Seismic change to the state’s closed primary system isn’t on the horizon, despite the recent surges in voter complaints to boards of elections and in rejected affidavit ballots cast by voters who weren’t enrolled in the proper political party, experts said.
New York is one of 11 states with a closed primary, meaning only registered Democrats may vote for Democratic candidates and Republicans for Republicans.
The system was created by the state in 1911, “and it’s been closed ever since,” said election law expert Jerry Goldfeder.
“We believe that enrollees of a party should make the decision as who the nominees are for the party,” he said of the founding principle, adding that there’s not enough political will to do things differently.
The restrictions rankled supporters of populist presidential contenders Bernie Sanders and Donald Trump who had missed the Oct. 9, 2015, deadline to switch their affiliations to Democrat or Republican to be able to participate in the April 19 primary.
“It’s a rigged system,” said Ina Bransome, 72, of Rockaway Beach, a Green Party member who volunteered for but couldn’t vote for Democrat Sanders. “The establishment Democrats have worked hard to keep control over the process.”
Trump’s daughter and son were in the same boat. They were enrolled as “blank” and didn’t register as Republicans in time to support their father at the ballot box. The daughter, Ivanka Trump, at a CNN town hall last month called the process “onerous.”

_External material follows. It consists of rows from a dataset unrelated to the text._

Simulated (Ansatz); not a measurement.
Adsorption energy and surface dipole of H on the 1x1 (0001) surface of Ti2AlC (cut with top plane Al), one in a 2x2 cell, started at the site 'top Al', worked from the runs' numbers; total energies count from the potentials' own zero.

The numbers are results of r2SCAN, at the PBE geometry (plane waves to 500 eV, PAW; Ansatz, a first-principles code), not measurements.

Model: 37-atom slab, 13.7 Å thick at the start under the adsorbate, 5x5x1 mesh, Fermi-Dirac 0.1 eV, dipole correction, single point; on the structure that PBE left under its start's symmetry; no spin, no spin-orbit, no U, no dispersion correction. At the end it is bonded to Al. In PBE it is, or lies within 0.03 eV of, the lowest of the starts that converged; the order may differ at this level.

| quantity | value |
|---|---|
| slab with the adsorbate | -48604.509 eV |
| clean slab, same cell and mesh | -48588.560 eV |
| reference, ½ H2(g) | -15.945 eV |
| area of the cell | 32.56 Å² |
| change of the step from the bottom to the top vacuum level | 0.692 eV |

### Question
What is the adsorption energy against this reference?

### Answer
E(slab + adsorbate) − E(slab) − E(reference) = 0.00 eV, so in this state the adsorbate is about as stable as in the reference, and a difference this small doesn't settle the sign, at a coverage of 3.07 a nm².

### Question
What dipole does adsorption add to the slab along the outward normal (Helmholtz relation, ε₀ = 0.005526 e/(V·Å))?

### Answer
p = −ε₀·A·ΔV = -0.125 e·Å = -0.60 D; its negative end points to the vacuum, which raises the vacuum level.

On primary day, many ineligible voters came to the polls either unaware of or despite the election law.
In Nassau and Suffolk counties, nearly 87 percent of provisional paper ballots cast weren’t counted. County officials attributed the large number of affidavit ballots to votes cast by those who missed the deadline to change parties.
New York City had a similar scenario with less than 27 percent of the affidavit ballots tallied.
Michael J. Ryan, executive director of the city Board of Election, at a meeting last month, said poll workers encountered “voters that did not necessarily understand the closed primary process in New York” and “voters that were not registered in the particular party for which they were attempting to vote.”
State Assemb. Fred Thiele (I-Sag Harbor), sponsor of a bill to permit registered voters who aren’t enrolled in a party to vote in a presidential primary, acknowledged an uphill battle for change.
“You have to be in it for the long haul,” he said. “We’re certainly building a lot of support for it, but I certainly would admit that we’re not there yet in New York State.”
He criticized the current system as archaic and fit only for the political environment that enabled Tammany Hall.
“It was designed to benefit the interests of party leaders and party insiders who want to be able to pick their candidates and control the process,” he said.
A bill he has co-sponsored to move the deadline for party-switching closer to the primary has a much better shot, he said.
James Gardner, the interim dean of the University at Buffalo Law School, said angry voters shouldn’t blame state officials.
“The decision of whether to open or close a primary and to what degree is up to the political parties,” he said.
Gardner said the system is based on a democratic theory that “this is the right way to produce the most accountable political system.”